1 files changed, 701 insertions, 0 deletions
diff --git a/third_party/python/fluent.syntax/fluent/syntax/parser.py b/third_party/python/fluent.syntax/fluent/syntax/parser.py
new file mode 100644
index 0000000000..87075409f1
--- /dev/null
+++ b/third_party/python/fluent.syntax/fluent/syntax/parser.py
@@ -0,0 +1,701 @@
+import re
+from typing import Any, Callable, List, Set, TypeVar, Union, cast
+from . import ast
+from .stream import EOL, FluentParserStream
+from .errors import ParseError
+
+R = TypeVar("R", bound=ast.SyntaxNode)
+
+
+def with_span(fn: Callable[..., R]) -> Callable[..., R]:
+    def decorated(self: 'FluentParser', ps: FluentParserStream, *args: Any, **kwargs: Any) -> Any:
+        if not self.with_spans:
+            return fn(self, ps, *args, **kwargs)
+
+        start = ps.index
+        node = fn(self, ps, *args, **kwargs)
+
+        # Don't re-add the span if the node already has it. This may happen
+        # when one decorated function calls another decorated function.

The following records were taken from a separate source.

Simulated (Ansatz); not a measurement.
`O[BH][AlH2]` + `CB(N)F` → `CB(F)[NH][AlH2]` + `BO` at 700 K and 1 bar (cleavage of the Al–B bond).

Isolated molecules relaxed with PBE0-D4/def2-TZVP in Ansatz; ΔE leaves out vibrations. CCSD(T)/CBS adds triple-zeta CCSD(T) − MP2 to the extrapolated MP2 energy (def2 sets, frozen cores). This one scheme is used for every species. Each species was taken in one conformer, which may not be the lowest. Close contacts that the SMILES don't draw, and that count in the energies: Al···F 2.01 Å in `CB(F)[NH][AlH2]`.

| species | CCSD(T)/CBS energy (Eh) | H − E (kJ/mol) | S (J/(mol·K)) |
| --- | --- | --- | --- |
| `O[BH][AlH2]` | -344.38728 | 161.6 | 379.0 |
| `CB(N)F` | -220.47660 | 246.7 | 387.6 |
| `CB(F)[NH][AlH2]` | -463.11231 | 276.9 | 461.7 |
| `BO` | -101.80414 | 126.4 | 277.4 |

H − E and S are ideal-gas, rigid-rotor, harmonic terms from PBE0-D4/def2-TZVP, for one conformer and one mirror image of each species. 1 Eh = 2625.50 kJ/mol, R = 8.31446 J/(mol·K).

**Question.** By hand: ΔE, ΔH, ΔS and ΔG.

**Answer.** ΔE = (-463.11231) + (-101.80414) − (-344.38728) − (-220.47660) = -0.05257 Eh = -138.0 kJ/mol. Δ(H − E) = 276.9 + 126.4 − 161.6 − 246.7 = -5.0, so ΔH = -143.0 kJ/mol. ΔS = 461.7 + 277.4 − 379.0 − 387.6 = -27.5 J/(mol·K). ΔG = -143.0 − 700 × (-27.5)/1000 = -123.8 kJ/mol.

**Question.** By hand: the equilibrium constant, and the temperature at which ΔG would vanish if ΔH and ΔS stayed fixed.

+        if node.span is not None:
+            return node
+
+        end = ps.index
+        node.add_span(start, end)
+        return node
+
+    return decorated
+
+
+class FluentParser:
+    """This class is used to parse Fluent source content.
+
+    ``with_spans`` enables source information in the form of
+    :class:`.ast.Span` objects for each :class:`.ast.SyntaxNode`.
+    """
+
+    def __init__(self, with_spans: bool = True):
+        self.with_spans = with_spans
+
+    def parse(self, source: str) -> ast.Resource:
+        """Create a :class:`.ast.Resource` from a Fluent source.
+        """
+        ps = FluentParserStream(source)
+        ps.skip_blank_block()
+
+        entries: List[ast.EntryType] = []
+        last_comment = None
+
+        while ps.current_char:
+            entry = self.get_entry_or_junk(ps)
+            blank_lines = ps.skip_blank_block()
+
+            # Regular Comments require special logic. Comments may be attached
+            # to Messages or Terms if they are followed immediately by them.
+            # However they should parse as standalone when they're followed by
+            # Junk. Consequently, we only attach Comments once we know that the
+            # Message or the Term parsed successfully.
+            if isinstance(entry, ast.Comment) and len(blank_lines) == 0 \
+                    and ps.current_char:
+                # Stash the comment and decide what to do with it
+                # in the next pass.
+                last_comment = entry
+                continue
+
+            if last_comment is not None:
+                if isinstance(entry, (ast.Message, ast.Term)):
+                    entry.comment = last_comment
+                    if self.with_spans:
+                        cast(ast.Span, entry.span).start = cast(ast.Span, entry.comment.span).start
+                else:
+                    entries.append(last_comment)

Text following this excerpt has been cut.